Welcome to Our Winter Table

Why do we eat? Do we eat to live or do we live to eat? Eating, as we know, is essential for life. But the question is, what does food really do for us? Does it just fill the need for sustainability of life, or is there more to it? Sharing a meal can bring connection. Eating a salad can make us feel healthy. Have you heard of Vitamin P? Eating for pleasure……. Food of healthy sustenance that fills that craving. The other day I was craving the taste of summer, so I bought some imported blackberries. To my surprise, they were so sweet and juicy and vine ripe tasting. It was so good! It brought me to memories of picking blackberries in Oregon. We would tie a small bucket around our waist and pick and eat until we and the bucket were full! I have found that the sense of taste can bring you back to a bygone time. A memory….. A feeling…. So here we are almost at the end of winter. As a farmer and gardener, we prepare and work all spring and summer for the harvest and preserving of food for winter. And now we are enjoying the bounty!

For many years, I have used Azure Standard (follow the link and enter JulieConrad1) to buy staples, organic fruits and vegetables I can not grow on the farm throughout the winter months. Here is a brief excerpt from Azure Standard:

We understand that naturally grown foods are instrumental in producing a long and satisfying life. We’d like to see more farmers and home gardeners turn to natural organic growing practices, so we do what we can to not only support the organic farmer but also provide as many organic products as possible.
We chose to call our business Azure Standard, to signify by the name what we are attempting to do. Azure is a shade of blue which has been associated with law, justice, and honesty. In raising an azure standard, we want to place an honest standard in the marketing of food. We feel that the correct way to effect a positive change is not to attack the way it is being done, but to begin to do it right.

We are dedicated to the “organic principle” of cooperating with nature and we pray others will join us so that we may once again see prosperity in our land.
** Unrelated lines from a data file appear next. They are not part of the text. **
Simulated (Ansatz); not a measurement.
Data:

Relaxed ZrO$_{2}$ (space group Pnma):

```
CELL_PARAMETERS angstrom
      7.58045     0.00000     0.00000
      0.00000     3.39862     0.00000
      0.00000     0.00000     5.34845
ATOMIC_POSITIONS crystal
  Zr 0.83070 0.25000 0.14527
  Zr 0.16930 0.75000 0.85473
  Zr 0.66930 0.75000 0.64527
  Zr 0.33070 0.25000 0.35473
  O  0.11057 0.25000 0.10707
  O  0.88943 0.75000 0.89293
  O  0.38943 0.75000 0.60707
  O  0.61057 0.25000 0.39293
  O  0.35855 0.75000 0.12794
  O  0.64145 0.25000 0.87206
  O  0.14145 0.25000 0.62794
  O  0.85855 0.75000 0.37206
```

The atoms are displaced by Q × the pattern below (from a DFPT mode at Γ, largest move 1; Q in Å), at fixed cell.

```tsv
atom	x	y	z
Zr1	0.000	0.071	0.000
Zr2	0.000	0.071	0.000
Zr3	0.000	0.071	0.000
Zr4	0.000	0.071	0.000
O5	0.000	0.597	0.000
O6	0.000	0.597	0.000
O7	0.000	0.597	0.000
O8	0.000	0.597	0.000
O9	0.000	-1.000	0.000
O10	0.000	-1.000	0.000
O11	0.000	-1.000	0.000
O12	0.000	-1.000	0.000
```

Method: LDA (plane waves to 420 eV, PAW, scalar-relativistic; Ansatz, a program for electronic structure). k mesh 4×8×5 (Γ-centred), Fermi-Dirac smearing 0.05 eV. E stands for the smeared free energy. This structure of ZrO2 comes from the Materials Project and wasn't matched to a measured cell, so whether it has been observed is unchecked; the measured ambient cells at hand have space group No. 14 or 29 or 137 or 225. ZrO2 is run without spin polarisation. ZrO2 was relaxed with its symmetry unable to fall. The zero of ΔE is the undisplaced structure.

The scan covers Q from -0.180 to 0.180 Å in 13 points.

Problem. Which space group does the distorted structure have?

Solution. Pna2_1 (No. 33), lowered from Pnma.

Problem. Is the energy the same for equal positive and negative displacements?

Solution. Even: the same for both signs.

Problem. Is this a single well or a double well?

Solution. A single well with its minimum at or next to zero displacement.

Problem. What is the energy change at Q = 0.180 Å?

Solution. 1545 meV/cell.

I invite you to take a peek at what Azure Standard offers! It has been a wonderful way to support a healthful way of eating for me and my family.

Our meals in the winter look a little different from what we consume in the summer months. Up here in Montana, we enjoy warm, comforting food that will sustain us throughout the day. Warming soups rich with broth and sustaining vegetables from the pantry. Roast meats are a favorite, seasoned with dried herbs from the garden. Winter is a time of eating soul food…….food that warms your tummy and heart. Seasonal winter food can be so rich and hearty.

We still spend plenty of time outside, regardless of what the weather and temperatures are doing. Giving extra hay to the sheep and cows and breaking the layer of ice from the water troughs is part of the deal! I have found that during the winter months; I appreciate a heartier breakfast than in the warmer months of summer.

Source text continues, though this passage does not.